Abramovich set out at Chelsea in June 2003 in a stronger place because the team he bought were already on the edge of title challenges. His first really smart hire was a noncombatant: José Mourinho, who pushed Chelsea across the Rubicon of a first league title for 50 years. In his first season Abramovich lost £140m and there has been much bungling along the way. Interfering in Mourinho's work was the cardinal error that led to a long spell of managerial instability which ended only when Carlo Ancelotti showed himself to be a master at handling the unofficial Chelsea cabinet headed by John Terry.

For his £600m Abramovich has boughthimself three league titles, a trio of FA Cups and two Carling pots, plus a Champions League final. Not bad, in football's warped economics. City's owner, whose fortune was said during the takeover to be "many, many billions of dollars", has reached the Europa League so far. His is more of a bottom-up transformation, motivated, we assume, by the knowledge that Abu Dhabi's oil will run out in 90 years.

In the governing families of the United Arab Emirates, Sheikh Mansour is among those pushing for modernisation and diversification: hence the purchase, after 13 hours of talks with Thaksin Shinawatra in the seven-star Emirates Palace, of an institution who could not dispute the title of second biggest club in Manchester.

So what can Sheikh Mansour learn from Abramovich?

Chiefly, that without the right manager you're whistling Dixie. Only a handful of European coaches can manipulate a squad of 25 multimillionaires while coping with the prickly heat of expectation. Mourinho could, so could Guus Hiddink. Ancelotti brought realpolitik. The City job, though, has come too soon to another Italian, Roberto Mancini, a student impersonating a professor.

Sheikh Mansour's net spend on players is £300m and the annual wage bill will obliterate the £100m barrier in the next accounts. Against that background the owner must wince to see City take to the pitch with three defensive midfielders, or to hear the constant grumbling about the manager's training ground routines.
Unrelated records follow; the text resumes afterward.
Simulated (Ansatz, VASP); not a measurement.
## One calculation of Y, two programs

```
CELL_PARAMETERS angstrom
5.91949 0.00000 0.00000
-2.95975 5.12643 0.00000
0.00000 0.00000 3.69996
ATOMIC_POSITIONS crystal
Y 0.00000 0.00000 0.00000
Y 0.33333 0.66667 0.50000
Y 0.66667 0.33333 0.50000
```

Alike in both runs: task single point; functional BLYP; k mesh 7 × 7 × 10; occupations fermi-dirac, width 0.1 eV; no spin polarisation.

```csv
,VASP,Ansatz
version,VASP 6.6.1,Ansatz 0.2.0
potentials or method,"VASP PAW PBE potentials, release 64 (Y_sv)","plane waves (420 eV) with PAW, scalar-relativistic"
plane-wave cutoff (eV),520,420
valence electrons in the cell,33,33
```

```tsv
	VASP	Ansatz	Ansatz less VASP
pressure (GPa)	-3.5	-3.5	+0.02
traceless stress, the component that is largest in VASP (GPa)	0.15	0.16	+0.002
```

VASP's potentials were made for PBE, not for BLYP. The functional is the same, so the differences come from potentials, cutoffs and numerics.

For Mancini to be shoved aside would not shock. The issue is whether the Sheikh's men were wise to appoint a young coach who made his breakthrough at a conservative club (Internazionale) in a more defensive league (Serie A) and expect him to adapt to the pinball tempo of the English game at a club where holding midfielders (Yaya Touré) can earn nearly £200,000 a week if all the clauses and incentives in their contracts are activated.

Abramovich and his Middle Eastern rival owe a debt, you could say, to Hicks, Gillett and the Glazers. Thanks to The Borrowers, few pause these days to consider the obscenity of the personal wealth behind City or Chelsea. Nah, forget that, the game's about to start.